1988. I was in the basement of Annie May Swift Hall, pulling records for my late night college radio show on WNUR, and I saw there was a new batch of vinyl albums on the New Releases shelf in the Folk section of the studio. A bright yellow and blue album cover caught my eye, and I pulled it. These Knees Have Seen the World, by The Dinner Ladies. I'd never heard of them. Not surprising. I'd never heard of most of the groups in the station's vast record collection. The album cover and promotional label noted that this was a new release from Hannibal Records, and was produced by Joe Boyd. Neither name meant anything to me. (I was not a college radio DJ because I was a music nerd. To the contrary, I knew nothing about music. I just liked listening to music, and the radio station had a much larger and more diverse collection than anyone in my dormitory. The fact that the turntables and mixing board were attached to a 7200 watt transmitter broadcasting across Chicago was, for me, beside the point.)
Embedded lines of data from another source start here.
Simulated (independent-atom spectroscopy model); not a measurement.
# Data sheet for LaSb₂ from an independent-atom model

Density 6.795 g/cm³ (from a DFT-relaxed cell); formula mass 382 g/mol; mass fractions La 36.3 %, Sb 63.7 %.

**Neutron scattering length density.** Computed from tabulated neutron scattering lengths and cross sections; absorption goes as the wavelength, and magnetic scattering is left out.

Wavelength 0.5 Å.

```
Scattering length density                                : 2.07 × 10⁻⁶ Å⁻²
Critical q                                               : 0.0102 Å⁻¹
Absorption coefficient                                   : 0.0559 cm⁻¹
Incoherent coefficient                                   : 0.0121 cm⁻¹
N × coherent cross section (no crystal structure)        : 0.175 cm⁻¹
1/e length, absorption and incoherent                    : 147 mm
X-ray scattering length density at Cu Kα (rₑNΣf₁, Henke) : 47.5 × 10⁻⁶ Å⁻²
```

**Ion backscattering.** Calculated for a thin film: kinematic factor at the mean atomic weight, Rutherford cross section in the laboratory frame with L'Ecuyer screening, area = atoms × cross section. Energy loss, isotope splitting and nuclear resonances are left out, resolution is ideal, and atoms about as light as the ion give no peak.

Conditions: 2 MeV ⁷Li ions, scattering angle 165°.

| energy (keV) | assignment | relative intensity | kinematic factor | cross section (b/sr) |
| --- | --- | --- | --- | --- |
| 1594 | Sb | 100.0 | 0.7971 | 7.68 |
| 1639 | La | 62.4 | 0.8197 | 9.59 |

The label also noted that Side A, Track 1, "Muscle in the Bud," was banned from airplay in the UK. Interesting, I thought. I took the vinyl LP out of its sleeve and put it on Studio B's preview turntable. A bright, peppy ukulele rhythm kicked in, progressing through three chords, and then in came the vocals. The words seemed to be about the prowess of plants. Grains. The potency of alcohol. The enduring nature of Mother Earth. Or all of the above. The lyrics in the verses were obscure, but the gentle bass (a plucked cello) and backing vocals of the chorus, made sure that this pleasant melodic earworm nestled deep within my cortex.

Muscle in the bud
a little power that'll knock you dead
muscle in the bud
makes a flower of its own bloodshed
lovers stumble from the pub
reeling from the muscle in the bud

For the next year and a half, the song became a staple of my late night explorations of unfamiliar music, one of the few fixtures (along with the Bonzo Dog Band's "Jollity Farm," Ella Fitzgerald's "Mack the Knife," and Ron Grainer's Main Titles to The Prisoner) in my weekly freeform show; and later, once I left college, it even inspired me to pick up the ukulele and learn chords so that I could play it myself.

The song was written by vocalist Mick Jackson (who would soon abandon music for creative writing-- not a bad move, as his novel The Underground Man was nominated for the Booker Prize), with Lorraine Bowen, credited on recorder and piano, Ken Davis, ukulele and guitar, and Julia Palmer on the cello (I assume it was Bowen and Palmer I could hear on backing vocals).

Years later, I can still detect nothing in the lyrics espousing subversion, independence for Northern Ireland, or overt sexuality (at least not human sexuality. There seemed to be several references to plant reproduction) that might lead to the song's banishment from the airwaves. (Was the bud might be a reference to marijuana?) I am left to assume that at some time in the late 1980s the BBC had instituted a "no ukulele" policy.